Fears of Gun

I felt the edge of the knife press against my throat. He didn’t push hard but I could feel its presence and maybe, if I really stop and try to remember or, more to the point, imagine, I can feel the coldness of the steel. I’d come to buy dope when the whole thing was nascent. I had no idea of the game. Or the rules. Somehow, I found out that there was a dealer around Melrose and Van Ness. I can’t remember how I ever met him, and it seems so unlikely that I’d even have any inroads to meeting him but for a period I had a pager number and I’d call him and he’d either come to me, after a very long wait or I’d go to him, somewhere near that intersection. Over time, other people, his support team I suppose got involved. This was very early on in my junky history and all of it felt so wild and exciting. At the end of the day, it was just me buying balloons of heroin from some Mexican guy in a shitty car but for a moment there I felt like I was in the rarified air of real junkies like Lou Reed or Nick or Keith. Christ, the things we imagine.

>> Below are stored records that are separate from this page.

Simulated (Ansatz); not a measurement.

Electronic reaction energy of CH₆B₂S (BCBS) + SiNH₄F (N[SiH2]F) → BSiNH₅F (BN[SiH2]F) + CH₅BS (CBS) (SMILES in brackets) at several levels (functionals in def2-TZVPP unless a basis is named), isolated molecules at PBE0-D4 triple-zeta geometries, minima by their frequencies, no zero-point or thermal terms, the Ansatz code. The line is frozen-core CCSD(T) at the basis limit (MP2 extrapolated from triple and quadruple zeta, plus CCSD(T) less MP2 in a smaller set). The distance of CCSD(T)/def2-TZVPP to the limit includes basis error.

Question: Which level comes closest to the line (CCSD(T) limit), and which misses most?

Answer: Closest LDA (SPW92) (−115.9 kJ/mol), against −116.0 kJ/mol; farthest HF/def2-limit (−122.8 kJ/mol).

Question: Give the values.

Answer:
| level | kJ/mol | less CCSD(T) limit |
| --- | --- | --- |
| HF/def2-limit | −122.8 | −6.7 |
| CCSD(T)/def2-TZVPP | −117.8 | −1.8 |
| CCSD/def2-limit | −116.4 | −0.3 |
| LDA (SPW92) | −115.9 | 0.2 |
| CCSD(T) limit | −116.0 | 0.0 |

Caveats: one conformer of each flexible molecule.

              At some point as is often the case I was handed off to some underling and I’d drive slow around those blocks and look for him. He was a corner guy. Not a pager guy. Corner guys are always hit or miss and sketchy. At the end of it all I had a connection who’d show up in minutes and sell me half ounces of dope and bags of cocaine. But that took many years. Such are the dreams and goals of a junky. A steady, punctual connection with good prices; imagine all your life’s goals reduced to this.

              I drove down Van Ness or maybe some other side street and see my guy. He’s with another kid. By this point, he recognizes my car and I pull over and he gets in. His friend, unknown to me gets in the back. Immediately I feel him push forward and press a knife against my throat. It’s a timid but deliberate presence as if he’s trying to impress the older guy, my guy, and he’s scared but feels compelled. My guy (imagine calling someone who is ready to cut your throat “my guy”) tells me to “give me your money!” And so, I do. I’d just pulled out thirty or so dollars from the new bank account that Leslie and I had just opened. It wasn’t easy. We had to get driver’s licenses and all sorts of stuff to open an account in California. I pulled out the cash and handed it to him. That’s it. The knife moved away, and doors opened and closed and they vanished.

              And so, I went back to the bank to get more money and came right back to the same place in the hopes of finding someone else. All of that happened in about twenty minutes. I get robbed with the edge of a knife at my throat and immediately get more money to try my luck again with the same bunch. I really don’t remember if I copped or not, but I suppose I did. If I didn’t it would have made a much bigger impact on me and I’d remember. Not getting high is a tragedy you remember; having a knife at your throat is a mere anecdote in this world I was slowly walking into.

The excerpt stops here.